The adoption of artificial intelligence (AI) accelerators in data centers could be stymied if existing hardware bottlenecks aren't addressed, warned Dell'Oro analyst Baron Fung, in a blog post this week.

"AI is driving the need for specialized solutions at the chip and system level in the form of accelerated compute servers optimized for training and inference workloads at the data center and at the edge," he wrote.

This specialized AI hardware is helping to accelerate workloads like image and speech recognition, security, and predictive analytics.

And while Fung admits that AI accelerators are only being used in a fraction of global data centers today, the market is expected to grow at a "double-digit compound annual growth rate over the next five years."

However, it isn't as simple as deploying more AI accelerators without first addressing the existing bottlenecks, he wrote, identifying four areas where developments are needed to realize the full potential of AI accelerators: rack architectures, networking, CPUs, and memory density.

Denser Accelerator Arrays Mean More Heat

Fung notes that AI accelerators are increasingly being deployed in a centralized rack architecture where multiple GPUs or other AI accelerators are housed within a single server. Nvidia's DGX A100 servers, which were announced in April, are one such example. Each system houses eight A100 GPUs.
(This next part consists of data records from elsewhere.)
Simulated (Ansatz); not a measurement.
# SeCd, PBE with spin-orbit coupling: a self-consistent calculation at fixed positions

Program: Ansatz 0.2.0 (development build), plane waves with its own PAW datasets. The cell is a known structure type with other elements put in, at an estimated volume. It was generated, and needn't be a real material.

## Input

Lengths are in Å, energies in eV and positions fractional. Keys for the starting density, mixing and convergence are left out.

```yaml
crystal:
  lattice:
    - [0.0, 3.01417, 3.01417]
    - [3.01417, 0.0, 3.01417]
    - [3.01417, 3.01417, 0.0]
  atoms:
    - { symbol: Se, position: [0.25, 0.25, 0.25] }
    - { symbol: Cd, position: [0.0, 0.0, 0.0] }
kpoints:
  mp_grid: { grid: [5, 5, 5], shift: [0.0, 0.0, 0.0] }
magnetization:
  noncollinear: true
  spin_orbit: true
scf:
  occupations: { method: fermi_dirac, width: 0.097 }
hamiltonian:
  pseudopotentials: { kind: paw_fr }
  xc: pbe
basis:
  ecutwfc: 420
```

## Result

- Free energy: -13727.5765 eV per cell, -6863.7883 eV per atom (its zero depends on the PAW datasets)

According to Fung, pooling large amounts of resources in a single server and virtualizing the hardware enables multiple users to run workloads at the same time. "Nvidia's recently launched A100 Ampere takes virtualization to the next step with the ability to allow up to seven GPU instances with a single A100 GPU," he wrote.

While this increases compute density by a wide margin over more traditional distributed architectures, where there is one GPU per server, it also introduced considerable challenges for thermal dissipation. And getting rid of all that heat may mean changing the form factor, power distribution, or cooling regime, Fung wrote, adding that some vendors have opted for liquid cooling, as is the case with Google's tensor processing unit accelerator.

Faster Networking Fabrics

Fung explained that as data centers shift to centralized compute architectures, high-speed network fabrics become essential. Nvidia's NVlink and InfiniBand — which Nvidia acquired with the purchase of Mellanox for $6.9 billion last year — are two such fabrics currently being deployed to cope with the mountains of unstructured data generated and processed in AI data centers.

However, Fung argues that 400 Gb/s Ethernet is now the ideal choice for bridging storage and compute nodes with the network fabric.

"I believe that these accelerated compute servers will be the most bandwidth-hungry nodes within the data center, and will drive the implementation of next-generation Ethernet," he wrote.

Beyond Ethernet, Fung also believes that smartNICs could be used to minimize packet loss, optimize traffic, and scale storage devices within networks using NVMe-over-fabrics. To that end, Nvidia, earlier this month, unveiled its BlueField-2 and BlueField-2X data processing units (DPUs), the latter of which combines a smartNIC with an Ampere-based GPU for accelerating AI workloads.

Don't Forget About the CPU

It's important to remember that these AI accelerators don't replace the CPU, Fung wrote. "The CPU can be viewed as the taskmaster for the entire system, managing a wide range of general-purpose computing tasks, with the CPU and other accelerated processors performing a narrower range of more specialized tasks."

Because of this, Fung argues that it's imperative to balance the number of CPU cores with the number of GPUs for a given workload.

Advancements from Intel and AMD are helping to better address AI workloads as well. Intel's third-generation Xeon Scalable processors are the chipmaker's second to feature integrated AI acceleration.

AI the Memory Hog

AI workloads are also pushing the boundaries of memory density. Citing a panel with Google, Marvell, and Rambus during the AI Hardware Summit late last month, memory quantity and performance is becoming a limiting factor for scaling AI training models.

"More memory capacity means more modules and interfaces, which ultimately degrades chip-to-chip latencies," Fung wrote. "There needs to be an optimal balance between memory bandwidth and capacity within the system, while adequately addressing thermal dissipation challenges."

Two potential remedies include three-dimensional stacking, to package memory chips closer together, and high bandwidth memory, which is already being used to minimize latencies, albeit at a cost premium.

Regulator Bottlenecks Ahead?

AI adoption may face new bottlenecks, according to The Wall Street Journal, which reported Wednesday that the Trump administration is close to completing guidance on how to regulate the technology.

The regulation seeks to help government agencies take advantage of AI while limiting its potential misuse, in what Michael Kratsios, senior technology official for the Trump Administration, calls a "light touch" approach. Kratsios argues that stiffer regulation, like those proposed by the European Union, could stifle AI development in the U.S.